What does the intensive focus on children do to a...

What does the intensive focus on children do to a parent's mental health? Jennifer Senior explores the question in her new book. Credit: Getty Images

ALL JOY AND NO FUN:The Paradox of Modern Parenthood, by Jennifer Senior. Ecco, 308 pp., $26.99.

I've been trying to write this review all weekend, but I keep getting interrupted. My 10-year-old had a friend over, and I had to make sure they weren't going to cut their fingers off as they sliced corks with a mini-saw to use with their slingshots. I agonized over whether I should let them do it themselves to gain independence, or whether it was too risky -- though my husband insisted it was perfectly safe.

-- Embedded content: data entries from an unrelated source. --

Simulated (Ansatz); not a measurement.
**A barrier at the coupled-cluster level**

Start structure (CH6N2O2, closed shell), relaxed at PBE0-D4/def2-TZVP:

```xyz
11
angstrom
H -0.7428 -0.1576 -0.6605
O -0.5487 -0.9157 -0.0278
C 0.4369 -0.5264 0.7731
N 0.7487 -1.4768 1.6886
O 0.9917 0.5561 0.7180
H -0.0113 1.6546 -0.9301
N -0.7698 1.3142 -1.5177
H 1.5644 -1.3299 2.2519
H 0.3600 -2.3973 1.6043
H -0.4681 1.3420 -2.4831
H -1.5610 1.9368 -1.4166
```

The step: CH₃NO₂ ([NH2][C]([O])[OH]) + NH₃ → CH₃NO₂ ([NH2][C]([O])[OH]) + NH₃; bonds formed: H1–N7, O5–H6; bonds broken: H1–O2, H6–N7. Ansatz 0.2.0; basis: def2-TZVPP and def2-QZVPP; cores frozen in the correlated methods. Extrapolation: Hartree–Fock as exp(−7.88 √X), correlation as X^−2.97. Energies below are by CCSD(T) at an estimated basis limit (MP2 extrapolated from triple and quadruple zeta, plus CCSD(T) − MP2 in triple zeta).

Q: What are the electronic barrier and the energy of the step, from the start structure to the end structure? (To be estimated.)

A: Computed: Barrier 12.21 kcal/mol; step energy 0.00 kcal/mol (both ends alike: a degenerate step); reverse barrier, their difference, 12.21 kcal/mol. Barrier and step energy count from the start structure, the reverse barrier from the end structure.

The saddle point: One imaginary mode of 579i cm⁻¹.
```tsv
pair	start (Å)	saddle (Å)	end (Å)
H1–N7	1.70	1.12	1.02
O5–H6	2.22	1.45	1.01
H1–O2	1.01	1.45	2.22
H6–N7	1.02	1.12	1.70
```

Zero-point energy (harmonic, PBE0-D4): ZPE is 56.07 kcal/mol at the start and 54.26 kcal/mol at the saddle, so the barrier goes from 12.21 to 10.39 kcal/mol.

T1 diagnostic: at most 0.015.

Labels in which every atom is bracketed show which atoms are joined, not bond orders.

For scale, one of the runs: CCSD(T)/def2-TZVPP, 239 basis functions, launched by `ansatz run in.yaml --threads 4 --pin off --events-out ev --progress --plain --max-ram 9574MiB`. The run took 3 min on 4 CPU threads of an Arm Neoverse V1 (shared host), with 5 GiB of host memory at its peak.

There were emails to answer for my job, as well as the usual household tasks: bills to pay, meals to prepare, laundry to fold. Who had time to write a book review, even though I'd already gotten an extension on the deadline?

Jennifer Senior would sympathize, I'm sure. Her new book, "All Joy and No Fun: The Paradox of Modern Parenthood," is a trenchant look into the world of contemporary parents, who spend way more time supervising their children's lives than their own parents spent supervising theirs, yet also are electronically connected to the office seven days a week. Who has time for relaxation, or hobbies, or friends, or talking to your spouse about anything other than logistics?

Senior's insight is that though there have been many books about parenting, no one has written about the effects of having kids on the parents' lives. We've been told we should be fierce Tiger Moms, pushing our children to excel, or strict like French parents, who produce gourmet eaters by not catering to a child's taste for chicken nuggets. But what does all this intensive focus on children do to a parent's mental health? Parenting is a "high-cost/high-reward activity," Senior says, quoting social scientist William Doherty, and the costs today are higher than ever because of the amount of time and energy parents are expected to put into the role.

The book is organized into sections including "Autonomy" and "Marriage," but it also moves chronologically, beginning with parents of babies and toddlers, then moving on to the elementary school years and the scary realms of adolescence. Senior seems to have read every book and study relating even tangentially to parenthood, and she gives us a digest of thinkers ranging from Margaret Mead ("What struck her as different about American parents was that they didn't know what particular goal they were steering their children toward") to Matthew B. Crawford, author of "Shop Class as Soulcraft" ("The information economy has made such a fetish of 'knowledge work' that people no longer experience the joys afforded by knowing how to do things with their hands").

Senior, a contributing editor at New York magazine, also goes into the field and meets parents, watching them interact with their kids and acting as a sounding board for their observations and complaints. There's a Minnesota nurse who works the night shift while her husband is the morning manager at a car-rental place; they rarely see each other as they hand off the care of their kids. A father in Houston wonders how hard to push his noncompetitive son to play soccer. In Brooklyn, a mother doesn't know what to do when she finds (unforwarded) naked pictures of her teenage daughter while snooping in her phone.

These glimpses into the conundrums of other parents are thought-provoking and fun to read. I would have liked more of them -- and more of Senior's own experiences, too. In the early chapters, especially, she quotes so heavily from other people that the book begins to feel secondhand; she even quotes one British psychoanalyst, Adam Phillips, quoting another, Donald Winnicott. I kept wanting to tell her to get into the "flow," that elusive state of being she describes as having been codified by another expert, Mihaly Csikszentmihalyi, and which she says new parents sorely miss.

But some of the parents have stuck with me, like Sharon, actually a grandmother who took in her baby grandson after her adopted daughter died. Or Jessie, who loses herself in dance parties with her toddlers. The last chapter is called "Joy," but there are glimpses throughout the book of the transcendence kids can bring to their parents' lives. There's one expert Senior didn't quote but whom I kept thinking of: Gretchen Rubin, author of "The Happiness Project," who says of parenthood: "The days are long but the years are short." Enjoy it while it lasts.